I’m searching for the best FTSE 100 dividend stocks to buy before this month’s Stocks and Shares ISA deadline. Should I add these popular income shares to my portfolio?
Diageo
Drinks giant Diageo (LSE:DGE) doesn’t offer the biggest dividend yields out there. For the current financial year the yield sits at 2.3%
This is some distance below the 3.7% average for FTSE 100 shares. Yet despite this, I still think it’s a top share to buy for long-term passive income. In fact, this is a blue-chip stock I already own in my ISA.
You see, Diageo has a brilliant record of dividend growth that few others can match. It’s raised the annual shareholder payout every year for more than 20 years. A rising dividend is important as it protects an investor’s wealth from the ravages of inflation.
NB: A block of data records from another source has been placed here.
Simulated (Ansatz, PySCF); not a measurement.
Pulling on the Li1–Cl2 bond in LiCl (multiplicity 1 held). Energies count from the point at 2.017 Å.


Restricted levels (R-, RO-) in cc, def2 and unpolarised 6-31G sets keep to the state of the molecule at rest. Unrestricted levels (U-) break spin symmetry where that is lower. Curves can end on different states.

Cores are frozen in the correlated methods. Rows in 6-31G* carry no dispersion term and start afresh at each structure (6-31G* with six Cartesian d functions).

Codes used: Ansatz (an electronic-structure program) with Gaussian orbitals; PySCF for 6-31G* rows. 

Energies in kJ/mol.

It has a strong track record of growing profits which, in turn, gives it the means to consistently raise dividends. This is thanks in part to the defensive nature of its operations. Demand for alcoholic drinks remains broadly stable at all points of the economic cycle.
This robustness is also down to the popularity of drinks such as Captain Morgan rum, Guinness stout and Smirnoff vodka. The huge sums Diageo spends on marketing gives these products exceptional brand power which, in turn, makes them essential purchases for many shoppers.
Diageo is a share I hope to never sell. That’s even though rising teetotalism could hit earnings growth later down the line.
Tesco
Like Diageo, Tesco (LSE:TSCO) has formidable brand power. This is helped in large part by its highly popular Clubcard loyalty scheme. On top of this, the FTSE company also has the best online grocery operation in the business.
These are factors that could cement its position as Britain’s biggest retailer and deliver solid profits growth. But I’m not convinced. This is because of the pace at which competition among the supermarkets continues to grow.
Tesco’s market share continues to gradually erode as customers flock to cut-price chains Aldi and Lidl. Latest Kantar Worldpanel data showed its market share fall further in the 12 weeks to 19 March, to 26.9%. This was down more than half a percentage point from the end of 2022.
The pressure looks set to intensify as the German discounters rapidly expand their store estates too. Heavy investment by its rivals in their own online channels also poses a significant threat.
What’s more, Tesco’s pull with consumers could deteriorate significantly as it makes changes to Clubcard. From 14 June, shoppers will only be able to double the value of their accrued points when spending them with reward partners. At the moment, customers are able to triple the value of their points.
Clubcard has helped the business fight off the threat of the value chains better than its traditional rivals like Sainsbury’s. Changes here could damage the grocer’s brand with cash-strapped customers and hasten their exit to cheaper retailers.
Tesco’s 4.1% forward dividend yield is highly attractive. But I’d still rather buy other FTSE shares for income. I think the retailer could struggle to grow dividends over the next decade as competition increases.